Additionally, consumer protection class actions are quite common in Israel. An action under Class Actions Law 5766-2006 can be filed against any business in connection with a matter between the business and a consumer, regardless of whether they are engaged in a transaction or not. As a marketing call fits the description, violations of the new law will likely set grounds for future class actions.

Businesses usually outsource marketing calls to inbound and outbound telemarketing services. Under the law, businesses are held fully liable for any violations committed by their service providers, thereby requiring businesses to ensure that their telemarketers properly scrub their lists against the do not call registry or else face regulatory and legal action.

The interplay with privacy laws

The amendment does not provide any guidance about businesses’ ability to make commercial calls to non-registered numbers. Presumably, under the Consumer Protection Law, after the amendment takes effect marketers will be allowed to make such calls.

However, in February 2017, Israel’s data protection authority, the Protection of Privacy Authority, published guidelines on the interpretation and implementation of the provisions of the Protection of Privacy Law on direct mailing. Under Protection of Privacy Law 5742-1981, the term “direct mailing" refers to any message sent to individuals based on their being part of a group determined by one or more individuals’ characteristics — in other words, messages sent to individuals based on their profiles. Under the PPL, direct mailing covers the transmission of messages through any type of medium, channel and network, including phone.

Under the PPA guidelines, creating a database for marketing calls requires lawful collection of the data and consent is the only lawful ground for processing, including collecting personal data. Accordingly, regardless of the opt-out regime for the direct mailing activity itself (including marketing calls), companies would still need to receive consent for collecting the data. If this view prevails after the do not call amendment takes effect, then in some cases (i.e., profile-based marketing campaigns), marketers who call non-registered numbers absent opt-in consent would still be at risk of violating the PPL.

The interplay between the Protection of Privacy Law and the new amendment under the Consumer Protection Law will likely stir debate over the right interpretation, and at least until courts deliver their opinions this will create complexities and uncertainty.

Key takeaways

Israel has a three-layered strict statutory regime for restricting the targeting of consumers with marketing messages, based on the privacy, telecommunications and consumer protection laws. Risks associated with violations of these laws are high and should be addressed properly.

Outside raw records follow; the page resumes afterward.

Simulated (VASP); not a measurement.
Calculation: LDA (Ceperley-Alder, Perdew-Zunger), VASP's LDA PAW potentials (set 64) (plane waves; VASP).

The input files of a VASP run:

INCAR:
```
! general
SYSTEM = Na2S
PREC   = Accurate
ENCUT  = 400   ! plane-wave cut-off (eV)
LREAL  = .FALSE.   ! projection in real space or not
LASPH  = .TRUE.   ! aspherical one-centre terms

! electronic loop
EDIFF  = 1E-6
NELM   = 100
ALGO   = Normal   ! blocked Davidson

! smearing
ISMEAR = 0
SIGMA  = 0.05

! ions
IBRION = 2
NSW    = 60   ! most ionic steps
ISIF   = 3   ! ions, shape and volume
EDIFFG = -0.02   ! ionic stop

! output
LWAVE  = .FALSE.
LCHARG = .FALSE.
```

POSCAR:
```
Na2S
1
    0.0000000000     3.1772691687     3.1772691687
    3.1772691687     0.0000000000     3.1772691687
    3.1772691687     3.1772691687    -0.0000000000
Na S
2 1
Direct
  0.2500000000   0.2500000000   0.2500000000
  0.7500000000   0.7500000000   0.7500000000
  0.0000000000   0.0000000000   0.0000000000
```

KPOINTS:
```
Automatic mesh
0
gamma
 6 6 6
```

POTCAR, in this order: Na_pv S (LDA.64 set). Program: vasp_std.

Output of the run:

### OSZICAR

A sound marketing strategy will need to address all of the following factors:

  • The lawfulness of the data collection by the company and its data sources.
  • The lawfulness of maintaining a marketing database.
  • The specific rules and limitations related to the relevant marketing channels.
  • The specific rules around the mandatory content in the marketing messages.
  • The management and documentation of an opt-out mechanism.
  • Necessary contractual arrangements with telemarketing services, including the right to monitor and audit their activities.

In light of the strict approach toward consumer privacy under Israeli laws and the significant risks associated with them, companies and organizations that target consumers in Israel should create and implement a marketing strategy that would meet the requirements under the law.